Victoria is a love story, a heist drama, an experiment in filmmaking and a reason not to talk to boys in clubs, all in one two and a half hour film.
The film is directed by Sebastian Schipper, and it follows Victoria, a Spanish girl living in Berlin, over the course of one night. Upon leaving a nightclub, she meets a group of four men, and begins a flirtation with one of them, Sonne. They promise to show her the real Berlin, but the night takes a sharp downward turn when they reveal that they are in trouble, and ask for her help.
It’s a fast-paced and dramatic film, which tells what is perhaps a slightly tired story in an interesting way. In large part, this is because of the filmmaking technique. While Alejandro G. Iñárritu’s film Birdman was famously made to look as though it was all shot in one take, Victoria, astonishingly, actually was. The camera follows the title character continuously, from the club to a rooftop to a bank and beyond, in a feat of filmmaking which must have been utterly exhausting for everyone involved. The viewer’s heart goes out to the poor cameraman. This technique gives the film a hyper-realistic vibe, not only in the moments of action, but particularly in the moments between them – the long stretches of time in elevators or cars, when the film would usually cut away. It’s action-packed, but there is still time for these quiet moments, as unescapable here as they are in real life.
As a result of this technique, the film is also largely improvised. According to the director, they had twelve pages of script that outlined the general story, and the dialogue was left up to the actors. They did an extraordinarily good job of this, and it is another thing which adds to the life-like feel of the piece – there are no dramatic monologues or overly emotive scenes, but instead, just natural conversation between the characters. Or natural for their situations, anyway, which are dramatic enough on their own.

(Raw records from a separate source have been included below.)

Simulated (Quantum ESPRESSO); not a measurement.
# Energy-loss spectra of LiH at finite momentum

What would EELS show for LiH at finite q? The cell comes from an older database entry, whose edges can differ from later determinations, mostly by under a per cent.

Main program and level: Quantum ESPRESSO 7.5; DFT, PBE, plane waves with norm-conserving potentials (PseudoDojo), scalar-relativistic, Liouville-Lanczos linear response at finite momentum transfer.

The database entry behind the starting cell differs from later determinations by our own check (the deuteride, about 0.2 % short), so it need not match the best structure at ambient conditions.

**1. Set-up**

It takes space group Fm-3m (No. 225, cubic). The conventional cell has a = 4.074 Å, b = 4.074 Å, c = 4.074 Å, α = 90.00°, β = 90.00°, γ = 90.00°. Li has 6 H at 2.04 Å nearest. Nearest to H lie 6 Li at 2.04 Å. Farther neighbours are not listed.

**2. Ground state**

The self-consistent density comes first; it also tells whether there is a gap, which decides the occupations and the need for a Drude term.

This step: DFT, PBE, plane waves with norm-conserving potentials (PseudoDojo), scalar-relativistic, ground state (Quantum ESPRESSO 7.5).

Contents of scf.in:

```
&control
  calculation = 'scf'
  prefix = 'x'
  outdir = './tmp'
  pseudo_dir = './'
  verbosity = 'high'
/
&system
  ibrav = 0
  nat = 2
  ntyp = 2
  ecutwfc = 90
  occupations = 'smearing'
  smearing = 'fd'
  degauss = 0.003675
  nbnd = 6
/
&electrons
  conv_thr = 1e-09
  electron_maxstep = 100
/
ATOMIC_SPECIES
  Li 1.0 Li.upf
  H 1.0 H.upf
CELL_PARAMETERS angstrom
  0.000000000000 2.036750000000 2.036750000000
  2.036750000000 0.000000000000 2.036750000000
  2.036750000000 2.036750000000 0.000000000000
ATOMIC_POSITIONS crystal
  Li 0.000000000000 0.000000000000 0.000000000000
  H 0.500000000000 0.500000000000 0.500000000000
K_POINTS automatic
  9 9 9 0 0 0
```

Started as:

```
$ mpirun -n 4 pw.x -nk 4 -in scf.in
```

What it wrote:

While in some ways the story is a familiar one, Schipper does bring modern, relevant ideas to it, elevating it a bit beyond a classic heist film. Victoria, for example, is a classically trained pianist, who practiced seven hours a day for sixteen years and sacrificed her entire identity, only to be told that she was not good enough, and would never be successful in her art. In many ways, this reflects the current struggle that young people face, as we are increasingly well-educated and well-trained, and yet remain uncertain as to whether we will be able to find gainful employment, whether we will ever be successful.
Overall, it’s an engaging film which pushes the boundaries of filmmaking technique without making this its only drawcard. We may have all seen heist films before, but they probably weren’t done like this.